Fans of Dude, Where’s My Car? will be disappointed to learn that Ashton Kutcher is not committed to its proposed sequel. Since this happy-go-lucky young actor has graduated to his own eight-episode MTV Jackass!-style reality series and executive producing his own sci-fi flick, his shoes are just too big for Jesse Richmond III in Seriously, Dude Where’s My Car?

"Someone wrote that in a magazine," says Kutcher of the As Seen in Variety rumor of his participation in part deux of Dude? "And all of the sudden that was the Bible. I haven’t even seen a script or committed to anything. I was on Letterman, and he asked me about it. I just joked that was the title of the next film, and all of the sudden they said I was doing it."

When asked if he would do the film after being formally asked to reprise his role, he gives the standard lane change by stating: "It would totally depend on the script and the director and all of the other elements."

In between all of these projects, both proposed and realized, Kutcher has revved up his career with yet another manic physical comedy, this time with a touch of good old-fashioned screwball. He plays a happy-go-lucky traffic reporter who falls for a sweet Beverly Hills gal (Brittany Murphy) through haphazard circumstances in Just Married.

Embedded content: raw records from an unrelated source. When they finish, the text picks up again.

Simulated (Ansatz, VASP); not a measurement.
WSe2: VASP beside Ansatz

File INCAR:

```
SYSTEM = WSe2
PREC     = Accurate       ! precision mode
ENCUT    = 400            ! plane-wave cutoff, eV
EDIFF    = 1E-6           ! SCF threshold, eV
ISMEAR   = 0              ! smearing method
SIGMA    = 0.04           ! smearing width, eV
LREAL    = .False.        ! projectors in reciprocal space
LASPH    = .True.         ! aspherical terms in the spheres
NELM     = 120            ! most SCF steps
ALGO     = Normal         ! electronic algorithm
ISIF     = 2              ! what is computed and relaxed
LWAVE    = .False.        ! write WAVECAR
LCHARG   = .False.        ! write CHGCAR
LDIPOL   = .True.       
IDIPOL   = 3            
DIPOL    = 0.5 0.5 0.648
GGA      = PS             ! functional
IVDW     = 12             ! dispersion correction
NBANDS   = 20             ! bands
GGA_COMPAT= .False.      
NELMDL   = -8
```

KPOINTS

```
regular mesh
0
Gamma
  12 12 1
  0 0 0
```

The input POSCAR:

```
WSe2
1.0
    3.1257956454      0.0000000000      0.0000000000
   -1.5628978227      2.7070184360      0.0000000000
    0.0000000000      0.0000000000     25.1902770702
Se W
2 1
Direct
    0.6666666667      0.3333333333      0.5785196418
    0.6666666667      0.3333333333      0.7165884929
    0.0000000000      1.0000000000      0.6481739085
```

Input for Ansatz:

In keeping with the conventions of the genre, her family isn’t convinced this not-so-rich suitor is quite good enough for their little girl. Ashton's character ends up marrying Brittany, and the actor dated her off-screen as well.

"I was doing That ‘70s Show at the same time (as filming the movie), so I was working 20 hour days while I was shooting it," says Kutcher of the filming, which took him to Europe. "But it was a blast! We got to go to Venice and everything. It was awesome. We were only there for seven days and I didn’t get to chill out there, but it was really amazing shooting there."

Thanks to the overwhelming tide of attention that Ashton received overseas, Just Married almost earned the working title of Dude, Where’s My Gondola?

"We were doing scenes like in the Piazza San Marco, and this crowd of like 100 people would come around and applaud. It was kinda cool," says Kutcher in a tone not too dissimilar to those of his blissfully unaware characters.

"We were working feverishly, and going in gondolas down the canals and people on the bridges would start yelling 'Dude, Where’s My Car?' at me. Which was kind of weird, because it was in an Italian accent."

As far as the romance that ensued from his canal-riding footsy-playing with Brittany Murphy, their so-in-love status, as seen on MTV and everywhere else, wasn’t as quickly recognized.

"We met during the movie, and then we went off and did our own movies. And then ten months after we finished the film, we started hanging out, and that’s when that really got going," says Kutcher coyly. Those who believe this match made in publicists' heaven might be a well-timed stunt to plug this Fox film, stay tuned to an awards show near you. They’ve done many presenter appearances together, so it will remain to be seen if they stay hitched after the film’s release.

In an attempt to get beyond being known as the comic sidekick or love interest, he executive-produced a film with a more scientific and serious side. Hopefully, the project, titled The Butterfly Effect, will help him dispel vehicularly-challenged films for years to come.

"It's pretty intense. It's about a guy who has the ability to change his past," he says of the time-jumping sci-fi film, which is tentatively scheduled for an April release from New Line. "By doing so, he [changes] his present day. So he ends up chasing his own tail, because every time he changes something, something horrible happens to someone he loves."

Actors frequently struggle to escape the spark that ignites their careers. Even Tom Hanks, with two Oscars and a handful of serious and acclaimed roles under his belt, will always be a Bosom Buddy to '80s-era TV viewers. Thanks to the huge run of his hit Fox comedy, Kutcher will surely always be known as that guy from That ‘70s Show.

However, the transition has been quite smooth for him, since he’s chosen to play characters that are similar to Michael Kelso, his befuddled small screen persona. The one thing he does miss when he’s on a film set is the "instant gratification" of doing a show in front of a live audience. But the step up to movies is a welcome one, since time can lead to more growth in his characters.

"You cannot even compare the two. But they take the same kind of skills. You get to be more focused on a film though, and can get a little more detailed with things and have more options. You shoot something over the course of a few days on a film, but on the TV show, you shoot it all at once in one day."

His return to the small screen might get him recognized as the next Johnny Knoxville or Jamie Kennedy. Kutcher will conduct an experiment of his own for MTV with "a reality show that is based on my wicked imagination and messing with my friends."

"It’s a guerilla —style candid camera show," he says of his jump into the reality arena. "It’s right on the edge of what we’re allowed to do. We’re really going to be messing with people."

One can already see the warning statement that flashes on the screen before most of MTV's raucous reality programming: Dude, Don’t Try This At Home!